I wonder if a big city type who enjoyed this river as I do, would wait for the flood. I suspect he would throw his wallet at that tree. It is an invader I suppose so such an initiative should be welcomed, but it is the attitude that goes with it which leaves me cold. I am one of very few who fish our Natal midlands trout rivers. I wonder to what extent the “fix-it –quick” mentality has made me a rare specimen. I suspect that fewer fishermen are prepared to wait for a good river season to come along, than was once the case. I think that there are many who would choose the comfort and cleanliness of a colour coded float tube and waders over the wet grass seeds stuck in the hair on their legs, that this river offers up. Walking a couple of kilometres up a river searching out a good spot, or having to phone around to find out the water level and colour is just not for everyone. More so, writing off a whole season due to a flood or a heat wave and waiting for next year requires true patience for those as passionate as I am about my fly fishing.
Moving on up I peeked in at “the glides”. They were a little low. This stretch is really only at its best with a good flow of water. March two years ago, (or was it three?) it was cooking and I took a good fish here. It seems I may have to wait for later in the year, or maybe it will only be right next year. (Or the year after! Patience man, patience). Above “the glides” comes siesta pool .

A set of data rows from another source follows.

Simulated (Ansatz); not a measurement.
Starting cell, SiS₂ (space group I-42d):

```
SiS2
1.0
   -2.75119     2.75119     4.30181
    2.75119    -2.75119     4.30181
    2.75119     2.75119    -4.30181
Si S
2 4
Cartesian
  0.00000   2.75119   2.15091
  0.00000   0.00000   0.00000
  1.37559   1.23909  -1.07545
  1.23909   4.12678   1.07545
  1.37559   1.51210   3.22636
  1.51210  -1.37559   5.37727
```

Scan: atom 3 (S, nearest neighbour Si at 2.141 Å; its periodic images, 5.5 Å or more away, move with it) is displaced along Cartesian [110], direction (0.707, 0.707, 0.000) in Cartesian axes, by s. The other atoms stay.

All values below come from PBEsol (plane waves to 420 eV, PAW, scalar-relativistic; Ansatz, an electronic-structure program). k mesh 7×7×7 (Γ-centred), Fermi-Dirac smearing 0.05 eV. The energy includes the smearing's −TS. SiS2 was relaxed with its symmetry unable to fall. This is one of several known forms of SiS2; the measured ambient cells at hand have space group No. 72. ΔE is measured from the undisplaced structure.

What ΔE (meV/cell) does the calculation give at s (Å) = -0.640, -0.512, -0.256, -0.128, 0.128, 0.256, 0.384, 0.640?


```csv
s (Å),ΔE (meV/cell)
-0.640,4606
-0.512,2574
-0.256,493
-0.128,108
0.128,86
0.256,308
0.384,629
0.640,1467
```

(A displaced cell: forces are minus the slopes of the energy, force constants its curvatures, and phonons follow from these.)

This pool has a large silt bank across the middle and a steep bank on the near side, so the way to fish it, in my view, is to avoid the long cast from the tail end, and rather fish it from the bank up towards the head of the pool. Here you can get to the waters edge. Modern convention will tell you that to fish across a tongue of current like this is just not on, but hear me out. I throw a loose line, with a sharp upstream mend, and a heavy beaded fly on the end. This set up goes drag free for most of the length of that tongue of water, and then when drag sets in, its passage has slowed anyway. Then I just draw it up and back slowly along the drop off of the bank of silt I mentioned earlier. On this morning a fish chased that fly as I pulled it back, and smacked it before my very eyes. Then it raced across the pool and made a flying leap. So who says brown trout don’t jump! The fish threw the fly and was gone in an instant.
In a moment like this, does one curse?
I probably did that morning, but I ask myself why. I would have returned the fish anyway. It was only about half a pound. As it was I got to see his speckled flanks flash in the sunlight, just as I might have done if he lay gasping in my hands. The moment that he was airborne was an uplifting one, if you will excuse the pun, and I was that little bit richer for it. In any event, the herd of curious Holstein heifers that had gathered behind me seemed immensely impressed. They all leaned forward, presenting me with their black wet noses, and breathing their vapours at me almost breathlessly. I greeted them all by number and invited them to join me as I continued up-river. None accepted. When you are alone on a river you can do such crazy things, and its much safer than singing in the car, because there is no chance of being seen.
Above siesta pool are the Nkonka rapids which are too shallow to hold a good fish. However, if you like a good splash in the river I can recommend them. The river bed is made of fine gravel, that crunches as you walk, and the giggling water scurries past your feet and ankles barely trying to hold you back at all.
At the corner pool you once again are forced to use the across and down thing, due to a large fallen tree that cuts across the pool. This water looks so deep and good, but in all honesty, I don’t recall ever catching a fish here. I fish it every time I pass it though, in the hopes that one day I shall hook the leviathan whom I am convinced lives in its inky depths.
On this particular morning it became hot and windy at about that point. So I had a few furtive casts in the “canal” before hauling up the steep hill to my pickup. There I lowered the tailgate, and using it as a seat, I enjoyed some cereal and coffee while I admired the view. The lush ryegrass waved in the wind below me, and a dove streaked across the river valley between the pockets of shelter. The valley was deserted and the solitude was not even broken by an antelope or a herdsman. There was just grass, and hillside, and wind, and I.
When I returned that morning I was asked as usual: “so did you catch anything?”
And in response to my reply I received the usual sympathetic sigh. “bad luck! Jolly bad luck”.
Well, if that’s bad luck, I hope I get to have a whole lot more of it in this lifetime.